Dutch Lady’s 1HFY18 net profit grew 1.2% to RM64.9m which is on track to meet our full year forecast, at 46%. Revenue rose marginally to RM520.4m or +1.3% yoy. As a result EBIT margin gained 0.4 ppts to 16.9%.
On qoq basis, revenue fell by 4.5% to RM254.2m caused by shorter selling days given the festival season and Ramadhan, according to the company. Despite the zero-rated GST, we believe consumer spending trend during the period was more focused on discretionary items. Consequently, net profit declined by 10.3% to RM30.7m mainly due to an unfavourable exchange rate thus resulting in NP margin decreasing to 12.1% (-0.8 ppts).
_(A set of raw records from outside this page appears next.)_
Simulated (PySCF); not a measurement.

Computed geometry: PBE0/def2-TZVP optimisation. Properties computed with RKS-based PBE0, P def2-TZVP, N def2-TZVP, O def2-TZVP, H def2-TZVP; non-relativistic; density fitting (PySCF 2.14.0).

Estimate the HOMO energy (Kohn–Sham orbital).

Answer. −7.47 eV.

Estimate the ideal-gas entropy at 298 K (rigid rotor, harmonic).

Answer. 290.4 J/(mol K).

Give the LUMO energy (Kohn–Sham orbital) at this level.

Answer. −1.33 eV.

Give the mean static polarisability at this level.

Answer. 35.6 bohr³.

Revenue in 2Q18 reduced by 3.5% from RM263.5m yoy whilst profit fell 4.7%. Pre-tax profit margin as a result, dropped to 15.9% from 16.2% a year ago. Despite the zero-rated GST period in June, Dutch Lady’s results did not indicate the company benefited much from the tax holiday period in the current quarter performance. On a positive note, the company’s balance sheet remained healthy, i.e. net cash position.
While the outlook is still challenging due to the stiff market competition and weak ringgit (as raw materials are imported is USD), we believe the company’s strong brand name and its continued efforts to defend market share ensures its brand equity remains solid. Overall, we expect margin for FY18 to improve to 12.5% from 11.1% in FY17.
No adjustment is made to our earnings. We retain our Hold recommendation with DCF-derived TP of RM65.00 (WACC: 7.6%).